It takes two to succeed.
When they tell her she's never going to see you again, you need to know that she'll break down.
You need to know that she'll fight too.
Your fighting will look angry and defiant, and maybe emotional at times but not even close to enough to trigger change.
Because a sociopath would be just as angry and defiant, and that's what they think you are.
The difference (you know) is that a sociopath is reacting like that because they're not going to get their way - whereas an empath is reacting like that because a true connection - which is what they value above all else in the universe - is being severed for utterly wrong reasons and they're being painted as a sociopath and there's nothing they can do change it themselves. They see the suffering for both their soulmate and themselves and are desperate to relieve it but can't, and it breaks the heart and shatters the soul in a hundred ways.
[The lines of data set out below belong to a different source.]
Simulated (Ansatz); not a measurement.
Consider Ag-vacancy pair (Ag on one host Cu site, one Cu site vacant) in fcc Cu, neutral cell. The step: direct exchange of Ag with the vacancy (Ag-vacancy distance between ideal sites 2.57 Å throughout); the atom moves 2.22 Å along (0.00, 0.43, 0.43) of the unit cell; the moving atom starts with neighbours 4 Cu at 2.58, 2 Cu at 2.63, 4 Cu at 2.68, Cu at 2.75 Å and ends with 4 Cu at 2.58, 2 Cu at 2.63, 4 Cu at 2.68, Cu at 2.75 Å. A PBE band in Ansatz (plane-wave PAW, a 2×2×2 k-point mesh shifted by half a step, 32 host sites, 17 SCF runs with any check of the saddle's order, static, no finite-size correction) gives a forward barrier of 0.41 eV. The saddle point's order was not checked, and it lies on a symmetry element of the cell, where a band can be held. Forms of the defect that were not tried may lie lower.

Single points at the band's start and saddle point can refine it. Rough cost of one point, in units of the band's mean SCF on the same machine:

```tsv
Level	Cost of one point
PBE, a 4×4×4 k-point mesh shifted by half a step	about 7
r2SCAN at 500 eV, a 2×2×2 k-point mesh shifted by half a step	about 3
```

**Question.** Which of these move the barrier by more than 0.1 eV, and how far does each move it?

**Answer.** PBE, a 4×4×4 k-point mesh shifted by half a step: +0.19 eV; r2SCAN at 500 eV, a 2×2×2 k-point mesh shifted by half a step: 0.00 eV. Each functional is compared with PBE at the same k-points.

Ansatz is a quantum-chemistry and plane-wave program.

Anyhow, your breakdown is simply not enough.
But if SHE breaks down and says she loves you too and begs and pleads and has the same reaction but charged with more "feminine" emotion, that tells them your feelings are in sync - something that can only be demonstrated, not proven with any logic no matter how correct it is - then that's when they will start to see what they're doing from a different perspective.
The perspective will be of an outsider to this inexplicable thing; whereas before, YOU were the outsider. Now, both you and SHE are the outsiders and therefore, from both of your perspectives: THEY are.
If this happens and yet the new perspective falls to willful ignorance, that's something of a mortal sin.
However, if this doesn't happen: that there wasn't enough there to justify the continuation of the thing in spite of the apparent social consequences is not a "wrong" position to take.
Not allowing her to know in the first place is just abuse though.